Whatever your budget I think the first place to start is the head. Whether you use the standard 850 head or one from say a later 1000cc or 1100 you need to get the compression ratio up. Standard is 8.3:1 I think for the manual gearbox motors. If you can get hold of "premium" fuel you should be looking at CRs of around 10:1 or 11:1. This'll be achieved by getting the head skimmed by a machine shop which shouldn't cost too much. You have to work out how much needs to come off though which you can do accurately by measuring the capacity of the combustion chambers or by a certain amount of calculations and guesswork. If you're sure your head, block and pistons are standard it's quite simple to work out how much you can take off the head by measuring the area of the chamber part of the head and making a few assumptions. The 850 inlet ports are really small so you can open these up a bit. If you have access to a die grinder (or the cash for a machine shop) you can deshroud the valves. This involves cutting metal away from the pointy beak area but make sure you can still get the CR up to what you want when you're done. If you've got the know-how, equipment or cash you can have the complete head flowed (or buy a 998 Cooper head and get it skimmed)

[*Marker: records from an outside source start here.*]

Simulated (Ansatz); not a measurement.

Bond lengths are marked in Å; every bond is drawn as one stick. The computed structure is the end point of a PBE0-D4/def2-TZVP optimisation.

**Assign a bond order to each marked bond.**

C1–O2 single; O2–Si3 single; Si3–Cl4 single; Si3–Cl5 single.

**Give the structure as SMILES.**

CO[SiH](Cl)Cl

Next you can flow the carb. The carb has a thick spindle going through the middle of it and if you've got an HS2 it seems even thicker! This can be cut down and flowed. Inside the carb the port goes from round to square to round again and you can smooth off the sudden changes. Porting out an HS2 is good as you increase the flow whilst keeping the gas velocity. The early 850 air filter arrangements are tiny and you can change these to the later type which are larger and have a cool air feed. You can fit a K&N air filter too if you're not alarmed by possible extra engine wear.
If you've got the engine out you can have the block skimmed which'll mean you'll be able to deshroud the valves more.
850s don't have a lot of torque so have to be revved. Again, if you've got the know-how, equipment or cash you can have the conrods and crank lightened which mean the engine can be revved more and more easily. 850s should rev anyway in theory as the pistons are so small!
Next I guess is replacement parts. If the engine is out you can ("should") replace the cam for something better. On a street 850 you want something of 255 or 266 duration. The 850 block only has a single replaceable cam bearing so anything more would get eaten up really quick anyway. You can get the other two bearings fitted but it costs! The timing of the cam has an affect of altering the power band so you should really get the timing of it checked and fit offset cam keys if necessary. If you've got an early 850 with the weak springs you'll need to fit standard 998 springs if you plan on revving more than say 5000rpm. Duplex (double row) cam chain and gears is a good idea too as it'll keep the cam in time for longer and will be less noisy. If you can run to it, fitting offset rocker bushes will give you more valve lift.
Just looking at the standard inlet manifold you can tell it was designed to fit in a small space! These are generally crap and you can fit an aftermarket one but again don't go for anything too big, go for flow.
Next I guess is the exhaust. You *can*, if you really want to, keep the standard single box exhaust system but replace the single box with an RC40 box. Exhaust's flow better without the centre box (a common MG-B trick) but they are a little noisier. You'll get the gas speed along the narrow downpipe but you won't get the same back pressure from the silencer. More than that you can get aftermarket long centre branch manifold and slightly larger bore system.
You *need* to get the car rolling road dyno'ed after any changes as an 850'll need every hp it can get. If you've raised the CR and the ignition timing is out you run the run of blowing big holes in your pistons too.
I think I've covered most things. The above is pitched at someone wanting to improve their street motor on a limited budget. Of course if you want to nick the injection and turbo components from a Daihatsu Charade GTi you can.